API Reference#
This lists the detailed reference documentation for the tscompare Python API. The reference documentation aims to be concise, precise and exhaustive;
Summary#
|
Returns the array of "node spans", i.e., the j`th entry gives the total span over which node `j is in the tree sequence. |
|
Calculate the spans over which pairs of nodes in two tree sequences are ancestral to identical sets of samples. |
|
For each node in ts, return the age of a matched node from other. Node |
|
For two tree sequences ts and other, this method returns an object of type |
- tscompare.node_spans(ts, include_missing=False)[source]#
Returns the array of “node spans”, i.e., the j`th entry gives the total span over which node `j is in the tree sequence. Sample nodes that are isolated are “missing data”; inclusion of these spans are controlled by include_missing. (If include_missing is True then the span of each sample is always equal to the sequence length.)
- Parameters:
include_missing (bool) – Whether to include spans of nodes on which they have missing data.
Calculate the spans over which pairs of nodes in two tree sequences are ancestral to identical sets of samples.
Returns a sparse matrix where rows correspond to nodes in ts and columns correspond to nodes in other, and whose value is the total amount of span over which the set of samples inheriting from the two nodes is identical.
The shared span of a sample node with itself includes spans over which it has missing data.
- Returns:
A sparse matrix of class scipy.sparse.csr_matrix.

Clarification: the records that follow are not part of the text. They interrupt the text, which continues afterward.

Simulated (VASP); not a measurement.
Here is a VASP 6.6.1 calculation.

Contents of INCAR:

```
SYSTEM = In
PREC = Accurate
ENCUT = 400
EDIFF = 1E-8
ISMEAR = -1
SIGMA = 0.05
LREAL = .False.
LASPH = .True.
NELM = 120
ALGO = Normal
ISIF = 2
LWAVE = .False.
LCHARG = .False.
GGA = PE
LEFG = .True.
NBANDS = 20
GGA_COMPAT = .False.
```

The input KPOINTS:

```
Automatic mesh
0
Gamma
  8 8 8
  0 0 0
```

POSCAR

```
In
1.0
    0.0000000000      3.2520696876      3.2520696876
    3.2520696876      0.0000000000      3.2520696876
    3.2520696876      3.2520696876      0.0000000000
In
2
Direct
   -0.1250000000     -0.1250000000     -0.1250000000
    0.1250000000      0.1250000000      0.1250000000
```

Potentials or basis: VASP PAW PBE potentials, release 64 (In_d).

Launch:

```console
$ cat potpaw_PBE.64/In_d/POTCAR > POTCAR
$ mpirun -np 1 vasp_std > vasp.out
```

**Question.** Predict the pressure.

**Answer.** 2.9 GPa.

- tscompare.match_node_ages(ts, other)[source]#
For each node in ts, return the age of a matched node from other. Node matching is accomplished as described in
haplotype_arf()
.Returns a tuple of three vectors of length ts.num_nodes, in this order: the age of the best matching node in other; the proportion of the node span in ts that is covered by the best match; and the node id of the best match in other.
- Returns:
A tuple of arrays of length ts.num_nodes containing (time of matching node, proportion overlap, and node ID of match).
- tscompare.haplotype_arf(ts, other, transform=None)[source]#
For two tree sequences ts and other, this method returns an object of type
ARFResult
. The values reported summarize the degree to which nodes in ts “match” corresponding nodes in other.To match nodes, for each node in ts, the best matching node(s) from other has the longest matching span using
shared_node_spans()
. If there are multiple matches with the same longest shared span for a single node, the best match is the match that is closest in time. This requires that the samples are the same in both tree sequences: in other words, if node i is a sample node in ts, then node i is also a sample node in other (and vice-versa).For each node in other we compute the inverse matched span as the maximum shared span amongst all nodes in ts for which that node is their best match.
Then,
ARFResult
contains:- (arf)
The fraction of the total span of ts over which each nodes’ descendant sample set does not match its’ best match’s descendant sample set (i.e., the total un-matched span divided by the total span of ts).
- (tpr)
The proportion of the span in other that is correctly represented in ts (i.e., the total inverse matching span divided by the total span of other).
- (matched_span)
The total “matching” and “inverse matching” spans between ts and other. The “matching span” is the total span of all nodes in ts over which each node is ancestral to the same set of samples as its best match in other. The “inverse matching span” is the total span of all nodes in other over which each node is ancestral to the same set of sample as its best match in ts.
- (total_span)
The total node spans of ts and other.
- (rmse)
The root mean squared difference between the transformed times of the nodes in ts and transformed times of their best matching nodes in other, with the average weighted by the nodes’ spans in ts.
The callable transform is used to transform times before computing root-mean-squared error (see
ARFResult
); the default is log(1 + t).- Parameters:
ts – The focal tree sequence.
other – The tree sequence we compare to.
transform – A callable that can take an array of times and return another array of numbers.
- Returns:
The three quantities above.
- Return type:
- class tscompare.ARFResult(arf, tpr, matched_span, total_span, rmse, transform)[source]#
The result of a call to tscompare.haplotype_arf(ts, other), returning metrics associated with the ARG Robinson-Foulds measures of similarity and dissimilarity. This contains:
- arf:
The ARG Robinson-Foulds relative dissimilarity: the proportion of the total span of ts that is not represented in other. This is: 1 - matched_span[0] / total_span[0]
- tpr:
The “true proportion represented”: the proportion of the total span of other that is represented in ts. This is: matched_span[1] / total_span[1]
- matched_span:
The total matched node spans between ts and other, in order (match, inverse_match), where match is the total span of ts that is represented in other, and inverse_match is the total span of other that is represented in ts.
- total_span:
The total of all node spans of the two tree sequences, in order (ts, other).
- rmse:
The root-mean-squared error between the transformed times of the nodes in ts and the transformed times of their best-matching nodes in other, with the average taken weighting by span in ts.
- transform:
The transformation function used to transform times for computing rmse.